Along with FUEL, grants were awarded to Ferndale Lower Elementary, Ferndale Middle School, & University High School. The four learning gardens were completed in the spring of 2018, with the help of excited students and leaders from around campus as well as Big Green volunteers. Students helped load the raised beds with healthy, organic soil and plant vegetable and fruit starts to be harvested throughout the growing season.

In our first ever harvest this past July, over 40 students and teachers came to our  gardens and learned about the different plants that they themselves had grown from seedlings (planted as a school in May) and studied the many edible parts of plants. Students tasted and harvested cilantro, dill, green beans, snap peas, and dragon beans. Volunteers were on hand to weigh each student’s individual harvest before they took home the fruit of their labors to share with their families. Corn and potatoes are still growing in the learning garden, awaiting a fall harvest. FUEL has been fortunate to
have a variety of vegetables in the gardens in the back of the school building, supported by the garden team of Ms. Hillebrand, Mr. Grzesik, and a team of dedicated parent volunteers, led by Christine Martin. Much of the harvest from these back gardens are used in the annual Fall Festival stew!
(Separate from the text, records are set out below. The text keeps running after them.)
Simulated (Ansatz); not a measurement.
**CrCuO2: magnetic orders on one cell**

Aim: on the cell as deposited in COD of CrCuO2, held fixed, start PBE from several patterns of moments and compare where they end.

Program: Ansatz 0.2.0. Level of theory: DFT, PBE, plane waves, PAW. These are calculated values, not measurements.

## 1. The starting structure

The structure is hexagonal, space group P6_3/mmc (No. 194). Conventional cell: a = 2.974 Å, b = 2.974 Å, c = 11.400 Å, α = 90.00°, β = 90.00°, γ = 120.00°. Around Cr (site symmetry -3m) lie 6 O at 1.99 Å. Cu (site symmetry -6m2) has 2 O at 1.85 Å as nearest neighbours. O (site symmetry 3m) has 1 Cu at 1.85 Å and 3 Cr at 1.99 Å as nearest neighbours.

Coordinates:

These outdoor learning spaces help us meet the needs of our many learners. Our goal this fall is to have each classroom enjoy at least one fall and one spring lesson planting and/or harvesting in the Big Green garden using their Garden Bites curriculum. These lessons are STEM-focused and allow students to explore the gardens while also engaging in inquiry-based learning activities. It is also our goal to connect our school’s quarterly healthy eating tastings to what we are growing in our learning gardens, thus bridging different school activities into one coherent experience for our learning community.